In short: Prices for Nvidia AI chips that are restricted from export to China have risen sharply on China’s black market as enforcement tightens.
Nvidia’s AI chips, the processors often used to run modern AI systems (like the “engine” inside a powerful computer), have become much more expensive to buy illegally in China, according to the Financial Times. Traders told the FT that tougher US investigations have made smuggling riskier and supply harder to find.
The FT reports that Nvidia’s DGX B300 server, a high-end system that includes eight Blackwell GPUs (graphics processing units, a type of chip often used for AI), now sells for more than Rmb8 million, or about $1.1 million, on the black market. That is up from about Rmb4 million six months ago. The same system typically sells in the US for about $400,000, according to the report.

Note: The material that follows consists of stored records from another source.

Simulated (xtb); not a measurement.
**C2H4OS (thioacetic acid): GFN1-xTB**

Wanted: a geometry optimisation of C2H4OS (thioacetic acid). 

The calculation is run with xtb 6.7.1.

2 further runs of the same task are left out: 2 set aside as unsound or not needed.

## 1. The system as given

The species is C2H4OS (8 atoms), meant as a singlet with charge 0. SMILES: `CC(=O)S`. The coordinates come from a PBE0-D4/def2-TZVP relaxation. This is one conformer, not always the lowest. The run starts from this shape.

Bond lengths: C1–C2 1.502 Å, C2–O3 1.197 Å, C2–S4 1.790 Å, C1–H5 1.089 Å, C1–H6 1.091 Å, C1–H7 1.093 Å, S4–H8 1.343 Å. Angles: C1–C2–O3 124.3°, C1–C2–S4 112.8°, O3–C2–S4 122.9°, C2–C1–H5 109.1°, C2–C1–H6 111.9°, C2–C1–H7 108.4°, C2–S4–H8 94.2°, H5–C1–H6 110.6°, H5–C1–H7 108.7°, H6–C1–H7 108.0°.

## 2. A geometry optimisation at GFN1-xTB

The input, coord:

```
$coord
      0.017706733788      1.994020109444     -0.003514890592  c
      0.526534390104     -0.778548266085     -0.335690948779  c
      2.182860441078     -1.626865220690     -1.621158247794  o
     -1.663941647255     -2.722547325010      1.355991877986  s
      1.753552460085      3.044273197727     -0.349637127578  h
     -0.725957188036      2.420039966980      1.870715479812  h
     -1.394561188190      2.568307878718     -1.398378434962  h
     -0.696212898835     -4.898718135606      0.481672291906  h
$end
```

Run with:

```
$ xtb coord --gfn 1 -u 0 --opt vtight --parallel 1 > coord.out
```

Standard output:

A workstation chip called the Nvidia RTX 6000 Pro also jumped in price, rising from about Rmb50,000 at the start of the year to as much as Rmb130,000. Traders said supplies were disrupted after US authorities stepped up investigations late last year. In March, a Supermicro co-founder and others were charged in a case involving alleged smuggling of $2.5 billion of Nvidia AI servers to Chinese customers.
Nvidia said building AI data centres from smuggled products is extremely difficult, and the company does not support or repair restricted products. Chinese authorities have also increased scrutiny of Nvidia hardware coming into the country, as China pushes local alternatives such as Huawei’s Ascend chips.
Higher chip prices can also raise the cost of renting AI computing power in China, and the FT found prices can be similar to, or higher than, those in the US for newer Nvidia systems. Watch whether tighter enforcement leads Chinese firms to buy older Nvidia chips, modify gaming chips for AI work, or shift more spending to domestic suppliers.